In addition to identifying top managers, Yusko’s job involves monitoring them once they have his clients’ money in hand. This review requires a different set of questions: Are they disciplined in their investment style, or are they creeping into areas where they don’t have expertise? Are they less hungry than they were in their younger days? Has something changed in their life that has taken their focus away from the job? The following are some of the red flags he looks for.
The Red Ferrari Syndrome. The hedge fund business is lucrative, and people can change when they start making serious coin. As the cash starts to roll in, some managers get lazy or focus more attention on acquiring new toys than on investing in the markets. There are some telltale signs: Does he have a fleet of new sports cars? Is she building a fourth vacation home? Is his golf handicap dramatically lower? Yusko tells the story of a tongue-in-cheek wager that Steven Feinberg, head of New York hedge fund Cerberus Capital Management, made with him as proof he’d never succumb to the Red Ferrari Syndrome. Feinberg declared that if he ever moved out of his house in Greenwich or bought a new car, he’d double the return Yusko made on his investment in Cerberus. Yusko says technically he could have called in that bet a couple of years ago because Feinberg bought a new Chevy pickup when his old one clocked 260,000 miles. Yusko chose to overlook it.
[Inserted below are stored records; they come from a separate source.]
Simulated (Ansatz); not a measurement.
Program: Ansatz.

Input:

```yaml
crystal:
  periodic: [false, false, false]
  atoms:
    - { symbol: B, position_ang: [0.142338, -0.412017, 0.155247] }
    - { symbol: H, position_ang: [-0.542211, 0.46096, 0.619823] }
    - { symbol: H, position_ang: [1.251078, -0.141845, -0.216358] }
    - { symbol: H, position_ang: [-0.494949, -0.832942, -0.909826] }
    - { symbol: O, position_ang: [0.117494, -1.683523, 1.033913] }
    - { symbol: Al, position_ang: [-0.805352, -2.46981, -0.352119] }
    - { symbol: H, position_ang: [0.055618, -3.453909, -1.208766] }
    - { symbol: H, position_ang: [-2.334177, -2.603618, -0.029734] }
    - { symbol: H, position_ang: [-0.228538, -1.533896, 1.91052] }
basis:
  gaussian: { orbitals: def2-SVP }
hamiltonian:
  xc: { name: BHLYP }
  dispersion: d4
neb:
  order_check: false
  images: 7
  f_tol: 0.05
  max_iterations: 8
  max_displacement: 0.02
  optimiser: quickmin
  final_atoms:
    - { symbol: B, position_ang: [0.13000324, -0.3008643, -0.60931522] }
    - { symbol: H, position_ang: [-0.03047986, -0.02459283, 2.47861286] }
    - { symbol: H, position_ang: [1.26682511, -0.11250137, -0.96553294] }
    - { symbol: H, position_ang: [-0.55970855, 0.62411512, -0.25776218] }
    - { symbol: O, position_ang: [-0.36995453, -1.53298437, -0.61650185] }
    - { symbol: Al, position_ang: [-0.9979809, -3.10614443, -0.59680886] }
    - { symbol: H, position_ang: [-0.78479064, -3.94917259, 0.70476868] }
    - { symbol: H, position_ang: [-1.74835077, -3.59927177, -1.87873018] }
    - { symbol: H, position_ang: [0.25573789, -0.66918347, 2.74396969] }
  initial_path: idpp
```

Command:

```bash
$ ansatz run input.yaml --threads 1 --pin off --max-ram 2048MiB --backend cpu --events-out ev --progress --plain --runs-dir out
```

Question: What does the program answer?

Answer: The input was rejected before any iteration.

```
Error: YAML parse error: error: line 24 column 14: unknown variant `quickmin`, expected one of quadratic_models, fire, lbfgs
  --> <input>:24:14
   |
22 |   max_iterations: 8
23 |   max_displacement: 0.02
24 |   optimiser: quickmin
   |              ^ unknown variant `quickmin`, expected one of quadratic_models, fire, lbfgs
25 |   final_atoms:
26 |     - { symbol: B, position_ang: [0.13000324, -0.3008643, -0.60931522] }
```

Calling in Rich. In 2000, after George Soros’s Quantum Fund lost 20 percent in the first two weeks of April when technology stocks tumbled, Soros told investors he was going to change the way the $8.5 billion fund was managed. Much of the money in Quantum was his, and he said he was more interested in preserving capital than in making more of it. “When people have too much of their personal money in the fund, they tend to become too careful,” says Yusko. “I don’t hire these guys to be conservative.”
Personal Tragedy. “People experience tragedy and loss, and that usually impairs them—many times beyond repair,” says Yusko. An ugly divorce, for example, can take a manager’s eye off the ball, and some investors may even pull their money out of a fund until the legal battle is over. Nevertheless, Yusko says there are many examples of managers who come back stronger after a grave illness or a huge loss. In 1998, John Meriwether’s Long-Term Capital Management lost 92 percent of its money and prompted a bail-out orchestrated by the Federal Reserve. A year later, he founded JWM Partners in Greenwich, Connecticut, and has produced steady returns ever since.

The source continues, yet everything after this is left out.